The items specifically named in the review are below, though there was little detail on the more selacious of those findings:
- getting drunk
- prescription drugs
- breeching curfews
The review also spoke to extreme fragmentation within Australia’s elite class of swimmer, more than would be expected even in a large group of that size, due to not enough opportunities for athletes to meld socially.
The specific recommendations to fix this culture include:
- Creating an ethical framework
- Update and refresh staff on internal codes of conduct for all levels of the organization
- Develop more formalized models for dealing with issues relating to standards of conduct
- Make sure that all levels of the organization are clearly and concisely communicated the standards of conduct and expectations.
Other areas that the organization commented on included the Swimming Australia brand, the community and connectedness of the sport, and the sport’s leadership. That includes a lot of thoughts about how the athletes interact with and are displayed by the Australian media. The more interesting recommendations were:
- Better control over both traditional media and social media, as well as open forums for the best practices in each case.

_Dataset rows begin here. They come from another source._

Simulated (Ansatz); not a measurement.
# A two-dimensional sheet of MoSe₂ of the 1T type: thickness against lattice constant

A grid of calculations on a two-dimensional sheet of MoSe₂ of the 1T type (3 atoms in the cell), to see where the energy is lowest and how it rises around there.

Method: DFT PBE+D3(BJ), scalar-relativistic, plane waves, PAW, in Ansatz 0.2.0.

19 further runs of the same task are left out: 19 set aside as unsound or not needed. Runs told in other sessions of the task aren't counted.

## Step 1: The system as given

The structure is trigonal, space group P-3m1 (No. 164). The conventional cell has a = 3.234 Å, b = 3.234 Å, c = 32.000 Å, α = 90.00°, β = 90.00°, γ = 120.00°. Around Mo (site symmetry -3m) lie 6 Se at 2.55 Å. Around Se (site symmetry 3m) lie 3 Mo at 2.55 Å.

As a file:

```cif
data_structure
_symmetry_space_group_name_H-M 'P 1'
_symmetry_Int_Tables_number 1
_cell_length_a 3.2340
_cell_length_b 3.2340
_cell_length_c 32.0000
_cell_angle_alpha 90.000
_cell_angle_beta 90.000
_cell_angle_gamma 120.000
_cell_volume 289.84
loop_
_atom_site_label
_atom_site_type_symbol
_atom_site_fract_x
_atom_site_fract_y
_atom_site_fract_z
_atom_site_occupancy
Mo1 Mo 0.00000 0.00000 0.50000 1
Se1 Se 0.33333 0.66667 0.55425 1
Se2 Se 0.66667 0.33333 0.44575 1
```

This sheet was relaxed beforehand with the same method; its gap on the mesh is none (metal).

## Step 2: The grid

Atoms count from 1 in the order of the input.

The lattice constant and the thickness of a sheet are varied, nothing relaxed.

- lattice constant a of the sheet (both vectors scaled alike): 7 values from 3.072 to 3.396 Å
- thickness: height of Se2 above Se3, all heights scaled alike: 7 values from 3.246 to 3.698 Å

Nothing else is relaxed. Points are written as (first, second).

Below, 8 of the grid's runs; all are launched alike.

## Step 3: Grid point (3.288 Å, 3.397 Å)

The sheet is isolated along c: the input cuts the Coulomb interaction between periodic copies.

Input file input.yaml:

- Connect elite swimmers better with swimmers and their families at the “grass roots level,” and generally trying to better connect all levels of the sport.
- Improve the partnership by “Investing and Reinvesting” in the ASA, which is the organization that represents Australia’s athletes collectively. Relations have immediately improved with the new executives at Swimming Australia, but under the old guard, Swimming Australia and the Australian Swimming Association were constantly butting-heads. The Bluestone review considered that the ASA should instead be used as a partner in driving the sport forward, while respecting their rights to negotiate on behalf of the athletes.
- Develop more personalities beyond just the super-elite swimmers to spread the focus and build the base of the ‘swimming story’.
- “Appoint leaders at all levels of the organisation based on leadership competency as well as experience,” seemingly a veiled accusation that the opposite had been happening.